Life Insurers Look Long Term for Cloud Strategy
This week I attended the 2016 Life Insurance Conference, jointly hosted by LIMRA, LOMA, SOA and ACLI. The focus of the conference was “Looking Long Term”, with sessions ranging from e-delivery for distribution, predictive analytics and other operational-focused areas to transformation, innovation and future capabilities, including a session I presented on “The Forecast is Clear: More Cloud in The Future”.
The opening keynote speakers were Jim Morris, CEO Pacific Life, and Josh Linkner, a best-selling author on innovation. Both presented thoughts on how the life and annuities business is looking to the future.
In Morris’ keynote he discussed how Pacific LIfe has taken a look at their future customers and developed principals for success, including speed/focus, relationships, flexibility and alignment. For example, they have initiatives now for simplifying processes and their products. I noted that absent from the strategy is “use cool new technology” – their focus is on better customer experience.
Linkner gave five steps to what he called “everyday innovation”. Actually he called the five steps “five obsessions of innovators”, which included “Get Curious” and “Get Scrappy”. One of his key points was that to be innovative, an organization needs to encourage creativity, which often leads to disruptive ideas.
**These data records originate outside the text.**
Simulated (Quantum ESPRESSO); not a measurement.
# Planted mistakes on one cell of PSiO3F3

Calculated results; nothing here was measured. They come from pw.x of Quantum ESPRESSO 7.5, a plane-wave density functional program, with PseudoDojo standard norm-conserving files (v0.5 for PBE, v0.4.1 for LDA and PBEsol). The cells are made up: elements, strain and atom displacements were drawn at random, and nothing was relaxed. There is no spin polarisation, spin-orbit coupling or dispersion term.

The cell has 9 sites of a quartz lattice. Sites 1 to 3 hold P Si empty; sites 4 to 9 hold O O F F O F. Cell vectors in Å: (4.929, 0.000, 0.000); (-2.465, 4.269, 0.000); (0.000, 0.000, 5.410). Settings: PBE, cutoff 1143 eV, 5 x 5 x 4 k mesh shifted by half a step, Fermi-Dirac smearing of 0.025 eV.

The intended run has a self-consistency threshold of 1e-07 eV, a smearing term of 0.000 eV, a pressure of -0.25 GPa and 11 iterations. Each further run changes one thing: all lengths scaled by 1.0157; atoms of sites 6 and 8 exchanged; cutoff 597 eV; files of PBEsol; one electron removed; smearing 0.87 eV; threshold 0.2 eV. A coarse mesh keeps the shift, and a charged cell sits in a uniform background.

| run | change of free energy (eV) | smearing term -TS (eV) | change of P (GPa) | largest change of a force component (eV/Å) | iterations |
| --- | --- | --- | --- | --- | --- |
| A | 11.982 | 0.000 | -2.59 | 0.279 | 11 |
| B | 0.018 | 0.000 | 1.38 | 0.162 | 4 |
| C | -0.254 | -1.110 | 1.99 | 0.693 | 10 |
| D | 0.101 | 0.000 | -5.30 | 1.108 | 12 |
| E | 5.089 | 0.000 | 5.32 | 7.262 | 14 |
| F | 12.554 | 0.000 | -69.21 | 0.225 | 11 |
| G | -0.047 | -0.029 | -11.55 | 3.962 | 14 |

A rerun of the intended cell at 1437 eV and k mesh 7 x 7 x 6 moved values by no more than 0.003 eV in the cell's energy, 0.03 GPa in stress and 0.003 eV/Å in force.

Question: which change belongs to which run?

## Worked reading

My session on cloud computing was well attended – life insurers and vendors alike are interested in the adoption of cloud-based delivery in the industry. After describing where SaaS, IaaS and PaaS solutions fit into the array of options for external delivery of IT services, I presented information from Novarica’s recent survey of digital, mobile and cloud capabilities and their use at insurance carriers. Adoption of SaaS for core systems is just starting at Life carriers, but as our survey showed, many large and some midsize carriers are using SaaS-based non-core solutions. These carriers noted that speed of delivery and the ability to provide unique capabilities were the key drivers for implementing in the cloud, and focused on security, performance and pricing when considering specific vendors. Insurers are generally finding value in cloud deployment, but still face challenges with lack of predictability in pricing and with upgrades. Most notably, few are considering any formal ROI or metrics for these efforts, which is an issue for most IT transformation projects across the industry.
Overall our survey found that cloud and SaaS solution adoption is growing at life insurers, with most large insurers and a growing number of midsize insurers planning to grow, enhance or maintain current capabilities. The forecast is clear – there will be more cloud in the future for life insurers.